Bulgaria gets new warning because of air pollution in Sofia and elsewhere

Written by on October 13, 2017 in Bulgaria - Comments Off on Bulgaria gets new warning because of air pollution in Sofia and elsewhere

Bulgarian capital city Sofia is more polluted than most other regions in Europe, and among the 14 most polluted zones on the continent, according to the European Commission’s Environment Directorate, which provided data during a conference on clean air in Sofia, held on October 12 and 13.

According to the data, six regions in Bulgaria have a major air pollution problem. Sofia is at the top of the list. During the conference, George Kremlis from the Environment Directorate urged Bulgaria to mobilize efforts in order to tackle its air pollution problem. Otherwise, it would suffer sanctions.

This is not the first warning Bulgaria got. In April, the European Court of Justice found Bulgaria guilty of exceeding the EU norms on fine particulate matter on the territory of the whole country, systematically and constantly. The court case had been initiated by the European Commission.

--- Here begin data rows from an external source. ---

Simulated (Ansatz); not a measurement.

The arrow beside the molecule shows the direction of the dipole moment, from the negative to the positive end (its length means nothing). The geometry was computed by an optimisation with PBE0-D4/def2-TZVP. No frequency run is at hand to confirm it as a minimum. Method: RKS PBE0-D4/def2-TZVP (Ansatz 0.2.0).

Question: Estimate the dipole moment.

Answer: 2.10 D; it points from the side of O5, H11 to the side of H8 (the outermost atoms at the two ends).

In Bulgaria, 188 per 100 000 inhabitants died as a result of air pollution in 2014. This is the largest number of air pollution related deaths in Europe, by far. Breathing in Bulgaria, above all in Sofia, is unhealthy, especially in winter. The situation in neighbouring countries is rather bad as well, but far better than in Bulgaria.

The main problems in Sofia and other Bulgarian regions:

> Too much particulate matter is floating through the air and inhaled by inhabitants.

> The carbon monoxide value is far above the norm.

Old vehicles with gasoline engines, old diesel engines and the use of solid fuels for heating are the three main sources for the dangerous pollution in Bulgaria.

Sofia mayor Yordanka Fandukova told Bulgarian-language media that the problem was already dealt with and the tendency was positive. According to the mayor, the air quality in Sofia has improved since 2011. She cited the ongoing modernisation of the city’s bus fleet. Fandukova also wants a facility which would turn waste into warmth and electricity for 70 000 households.

Some critics believe such a facility would do more harm than good. NGOs say that actions taken by Sofia municipality did not go far enough. They say that far more people have to be motivated to use Sofia’s public transport, which would have to be improved substantially.

One of the ideas discussed is a new vehicle tax system, which would charge owners of vehicles with high emissions a lot more than those driving greener cars.

At the conference on air quality in Sofia, it will be all about the so-called Sofia Urban Challenge today: A total of 15 European companies will present possible solutions for cleaner air.